Jay Rayner 

Restaurant review: Bristol Lido

With its invigorating setting and excellent food, Bristol Lido will soon be making waves across the city
  
  

Bristol Lido restaurant
Poolside at the Bristol Lido restaurant. Photograph: Antonio Olmos Photograph: Antonio Olmos

Bristol Lido, Oakfield Place, Bristol (0117 933 9530). Meal for two, including wine and service, £80

There is only one thing better than working up an appetite via a brisk bout of exercise before lunch: working up an appetite by watching someone else's brisk bout of exercise before lunch.

The restaurant of Bristol's Lido is perfectly positioned for a little vicarious fitness. It sits on the first floor of the newly renovated, glass-walled and sun-drenched building, with its summery yellow walls and hunky, solid beams. On a glowering and chilly winter's day, with the steam rising off the azure-tiled pool, it must feel like having a ringside seat at a cloud factory. But on our visit the spring sun shone and the water dappled, and sturdy young Bristolian mothers ploughed their watery furrows in such an exhausting manner that I had no choice but to pull lumps off the impeccable smoky-crusted bread placed before me just to help the swimmers build up their energy.

Sometimes when I sit down at a table I know that a restaurant is right – from the mood of the diners, from the cheeriness of the waiters, from the writing of the menu. Especially the menu, and the one at Bristol's Lido is a corker. Partly it is down to the words "wood roast", which – like "cotton-sheeted" and "sun-kissed" – come sodden with promise. It is hard to imagine the ingredient which would not benefit from wood roasting.

Here, on a menu which takes much of its inspiration from southern Europe, and many of its ingredients from its own kitchen garden, wood roasting is reserved for quail and venison, fish and potatoes, and that marvellous bread. Flavours are big and the essentials carefully managed. They make very fine pasta, for example, of the soft, silky, egg-yellow type, used here in ravioli of venison. The meat is long-braised to a tangle of glossy fibres, the pockets dressed with soft cubes of roasted pumpkin and an artery-hounding sage butter. Discs of more pumpkin turn up deep fried, drizzled with a slick of honey and with crumbly lumps of a mild goat's cheese, the whole sprinkled with oregano. It is a very simple, very effective plateful.

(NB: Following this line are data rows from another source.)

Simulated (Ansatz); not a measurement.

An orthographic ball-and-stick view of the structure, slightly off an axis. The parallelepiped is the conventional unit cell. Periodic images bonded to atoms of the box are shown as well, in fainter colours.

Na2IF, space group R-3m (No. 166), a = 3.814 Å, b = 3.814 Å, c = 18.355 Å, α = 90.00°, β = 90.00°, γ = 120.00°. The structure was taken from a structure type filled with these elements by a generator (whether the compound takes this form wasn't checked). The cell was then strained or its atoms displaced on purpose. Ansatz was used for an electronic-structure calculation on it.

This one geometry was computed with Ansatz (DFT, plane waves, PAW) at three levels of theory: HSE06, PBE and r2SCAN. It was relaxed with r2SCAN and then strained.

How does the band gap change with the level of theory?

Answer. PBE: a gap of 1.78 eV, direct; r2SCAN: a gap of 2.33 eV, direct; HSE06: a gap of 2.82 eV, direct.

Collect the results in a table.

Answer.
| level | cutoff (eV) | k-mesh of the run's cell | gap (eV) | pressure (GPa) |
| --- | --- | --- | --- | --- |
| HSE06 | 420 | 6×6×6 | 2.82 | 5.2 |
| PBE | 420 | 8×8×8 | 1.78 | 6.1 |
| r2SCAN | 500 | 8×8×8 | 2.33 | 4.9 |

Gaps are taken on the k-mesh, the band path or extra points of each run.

Main courses were equally pleasing, if a little clumsier. There was no arguing with the wood-roasted fillet of grey mullet, the skin glossy and crisp and the flesh still falling apart on the fork. The accompanying salad of fennel, blood oranges and potato could have benefited from a little finer knife work and something salty – anchovies? capers? – to perk it up. Likewise, you could not fault the flavours in a dish of slow-roast shoulder of lamb, the hunks of muscle then seared off and placed on a tomato-flavoured stew of bulgur wheat and cabbage, and dressed with a little yogurt. It was a big, paunchy, self-assured dish, and if they'd siphoned off some of the fat it would have been perfect.

Starters are around £7, mains £16-ish, though they do offer two small versions of most for £10. The dessert list is headed by a selection of ices to make you dream of real summer days: blood-orange granita; rhubarb and Campari sorbet; rosewater or chocolate, and white chocolate or tonka bean ice cream. We tried a scoop of their take on rum and raisin, made with Pedro Ximénez sherry. It was stuffed with soft fruit, and boozy and rich. A scoop of salted butter caramel had that perfect balance of sweet, salt and lightly burnt. As did their night-dark chocolate and salted caramel tart, with the sort of crust that makes a crack when you break it. Much lighter was a rhubarb and rosewater mess, a photograph of which could sit happily in a food dictionary as the definition of "girl's pudding".

What's striking is the effort that has gone into creating a very good restaurant, in a place that didn't necessarily demand it. The Bristol Lido is about its pool, its spa and the waterside café. The quality of the food here, in the tangled back streets of Clifton, is unexpected. And all the better for that.